Designed by Thomas Ustick Walter, a future Architect of the Capitol, the monument was erected by the Philadelphia, Wilmington and Baltimore Railroad to mark its completion of a Schuylkill River bridge and the first railroad line south from Philadelphia. The monument, which originally sat about 700 feet from the riverbank, was moved sometime after 1927 about 600 feet further inland, where it sat for decades by the main line that became Amtrak's Northeast Corridor. In 2016, it was moved to its present location, about 100 feet from the river's edge at the north end of the Bartram's Mile section of the Schuylkill River Trail.

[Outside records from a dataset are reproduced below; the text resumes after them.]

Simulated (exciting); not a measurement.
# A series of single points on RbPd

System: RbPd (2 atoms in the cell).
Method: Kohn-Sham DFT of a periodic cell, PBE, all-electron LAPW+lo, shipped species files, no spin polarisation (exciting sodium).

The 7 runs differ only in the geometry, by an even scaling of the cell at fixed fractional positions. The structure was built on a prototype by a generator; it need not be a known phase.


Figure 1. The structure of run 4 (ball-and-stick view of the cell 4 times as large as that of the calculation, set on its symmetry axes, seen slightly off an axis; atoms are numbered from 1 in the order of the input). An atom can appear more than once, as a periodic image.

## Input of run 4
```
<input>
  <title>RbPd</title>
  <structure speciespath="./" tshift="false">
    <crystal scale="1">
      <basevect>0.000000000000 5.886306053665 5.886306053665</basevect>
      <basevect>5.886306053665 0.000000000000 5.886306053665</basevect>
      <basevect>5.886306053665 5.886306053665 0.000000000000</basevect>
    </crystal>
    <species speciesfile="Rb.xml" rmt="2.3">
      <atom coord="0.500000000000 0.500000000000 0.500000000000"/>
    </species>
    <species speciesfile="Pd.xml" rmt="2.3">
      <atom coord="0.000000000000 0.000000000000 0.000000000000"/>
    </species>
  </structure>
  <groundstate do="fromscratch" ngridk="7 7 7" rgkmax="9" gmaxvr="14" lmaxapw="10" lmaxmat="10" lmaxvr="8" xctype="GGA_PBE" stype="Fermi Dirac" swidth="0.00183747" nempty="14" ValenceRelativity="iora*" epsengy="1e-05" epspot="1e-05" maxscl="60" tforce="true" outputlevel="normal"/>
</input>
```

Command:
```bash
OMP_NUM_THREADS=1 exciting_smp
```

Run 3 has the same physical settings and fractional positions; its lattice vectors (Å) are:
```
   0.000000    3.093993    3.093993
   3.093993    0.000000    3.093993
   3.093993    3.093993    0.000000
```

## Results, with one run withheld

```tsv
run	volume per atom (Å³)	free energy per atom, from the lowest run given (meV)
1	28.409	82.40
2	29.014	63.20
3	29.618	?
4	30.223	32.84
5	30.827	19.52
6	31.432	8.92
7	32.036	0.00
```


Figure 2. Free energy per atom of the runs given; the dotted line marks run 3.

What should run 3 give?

The monument commemorates the 1838 completion of the Newkirk Viaduct, also called the Gray's Ferry Bridge, over the Schuylkill River. The bridge completed the first direct rail line between Philadelphia and Baltimore, Maryland — tracks that closely paralled the King's Highway, the main land route to the southern states.
On Aug. 14, 1838, the PW&B board of directors decided to name the bridge after company president Matthew Newkirk (1794-1868), a Philadelphia business and civic leader, and to commission a monument at its west end. (Earlier in the year, the company gave Newkirk a silver plate worth $1,000 ($22,981 today) to reward him for arranging the merger of four railroads that together built the Philadelphia-Baltimore line.)